Global trade is cracking, and it’s already worse than you think
Forget forecasts. The collapse is happening now, and the early data shows just how severe the damage already is.
It’s no longer theoretical. The global economy is now delivering hard evidence that the era of trade wars, tariffs, and strategic decoupling is triggering real-world consequences, fast.
While central banks continue to cite “uncertainty” as their excuse for doing nothing, the early data now streaming in paints a very different picture. It’s not just a downside risk anymore, it’s an unfolding reality. And the results aren’t just grim. In some sectors, they’re catastrophic.
Global trade hits an air pocket
Containerised trade, the backbone of the modern global supply chain, is experiencing a wave of cancellations. Following a front-loaded frenzy of exports at the end of last year and into Q1 of this year, activity has collapsed. The payback has arrived.
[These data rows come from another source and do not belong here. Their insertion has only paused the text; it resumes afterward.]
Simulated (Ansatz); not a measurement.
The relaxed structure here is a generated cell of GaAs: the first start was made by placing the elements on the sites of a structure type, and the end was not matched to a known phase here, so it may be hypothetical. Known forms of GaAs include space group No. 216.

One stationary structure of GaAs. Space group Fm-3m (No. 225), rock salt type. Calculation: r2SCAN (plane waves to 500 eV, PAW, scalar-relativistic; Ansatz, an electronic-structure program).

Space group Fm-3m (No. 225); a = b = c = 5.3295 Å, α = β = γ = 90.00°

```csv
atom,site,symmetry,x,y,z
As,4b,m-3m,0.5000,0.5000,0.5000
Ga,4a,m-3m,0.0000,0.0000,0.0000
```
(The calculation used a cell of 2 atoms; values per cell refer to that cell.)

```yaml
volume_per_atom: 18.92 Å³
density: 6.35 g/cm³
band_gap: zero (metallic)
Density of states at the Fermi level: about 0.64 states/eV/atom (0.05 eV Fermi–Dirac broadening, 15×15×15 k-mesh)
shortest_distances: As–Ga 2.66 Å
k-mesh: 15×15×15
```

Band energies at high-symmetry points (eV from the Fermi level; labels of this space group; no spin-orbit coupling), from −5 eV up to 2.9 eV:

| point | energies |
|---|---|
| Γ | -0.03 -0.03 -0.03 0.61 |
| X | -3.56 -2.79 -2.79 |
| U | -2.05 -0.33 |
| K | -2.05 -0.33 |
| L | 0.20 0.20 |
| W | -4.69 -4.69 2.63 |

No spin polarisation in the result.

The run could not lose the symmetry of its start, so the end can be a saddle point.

According to CNBC, U.S. importers are being notified en masse of cancelled sailings out of China, with 80 blank sailings already logged by just one freight company. Alan Murphy, CEO of Sea Intelligence, warns of a continued sharp drop: "We won’t go to zero containers, but we will see a decrease... and a massive raft of blank sailings”.
In fact, from late March to early April, container bookings plummeted:
Global container volumes: down 49%
U.S. imports: down 64%
U.S. exports: down 30%
China-to-U.S. shipments: down 64%
U.S.-to-China exports: down 36%
Textiles, apparel, and wool fabrics all dropped more than 50%.
This is not a blip. It’s a shockwave.
China’s artificial high and inevitable payback
China’s March data looked strong on the surface. Exports surged 12.4% year-over-year, helping to prop up GDP growth to 5.4%, but dig deeper and it’s all smoke and mirrors. Almost 40% of GDP growth came from net exports, the highest share in over a decade, thanks to rushed orders trying to beat incoming tariffs.
On the import side, the real economy in China looks far weaker: imports fell 4% in March after an 8% drop in January and February. The result? A massive trade surplus, but not due to healthy economic conditions. The “growth” was manufactured. And now, the payback has begun.
Factory activity is already being scaled back. Shifts are being cut. Work weeks are shrinking from six days to three or four in some areas. Even analysts at Citi and UBS are slashing growth forecasts to 4% or less, calling for urgent stimulus.
South Korea sends another warning
South Korea, arguably the most reliable bellwether of global trade, has seen its own export engine stall out. In the first 20 days of April, exports fell 5.2% year-over-year. That followed a +5.5% gain in March, showing just how dramatic the reversal has been in just one month.
Shipments to the U.S. dropped 14.3%; to China, down 3.4%. Though Korea picked up some gains in exports to Europe and Taiwan, this represents the start of a global deflationary snapback, everyone competing for the same shrinking pool of demand.
Worse still, auto tariffs pose an existential threat to Korea’s vehicle exports, nearly half of which go to the U.S. Already, the Bank of Korea has warned of a potential negative GDP print in Q1 2025, and is cutting its growth forecast even further, yet still refuses to cut interest rates, frozen by “uncertainty”.
The Baltic Dry Index confirms the trend
It’s not just container shipping that’s suffering. The Baltic Dry Index, which measures the cost of shipping raw materials like coal, iron ore, and grain, is well below last year’s levels. At 1,261, it’s over 600 points lower than the same point in 2024. This means global demand for raw inputs is evaporating, hardly a sign of a resilient economy.
The U.S. is not insulated
The belief that America’s economy can escape the fallout is quickly being shattered. The Conference Board’s Leading Economic Index (LEI) fell 0.7% in March, following a 0.2% drop in February. Over the past six months, the LEI is down 1.2%.
This reflects weakening stock prices, crashing consumer expectations, and plunging manufacturing orders.
Take the Philadelphia Fed’s manufacturing survey:
January new orders index: +42.9
April new orders index: –34.2
That’s a 75-point collapse in just three months. The artificial highs from early-year frontloading are gone. We’re now seeing what the actual economy looks like on the other side, and it’s not good.
Fragility is the theme
What’s becoming undeniable is the fragility of the global system. The so-called “strong and resilient” economy narrative has always ignored the distortions, first from lockdowns, then from stimulus, and now from tariffs and trade disruptions.
We’re seeing a global economy front-loaded and hollowed out. The early returns from April show us a world not teetering on the edge, but one already stepping into the downturn.
From China and South Korea to the U.S. and Europe, the early data says this isn’t just a downturn. This could be the start of the worst-case scenario.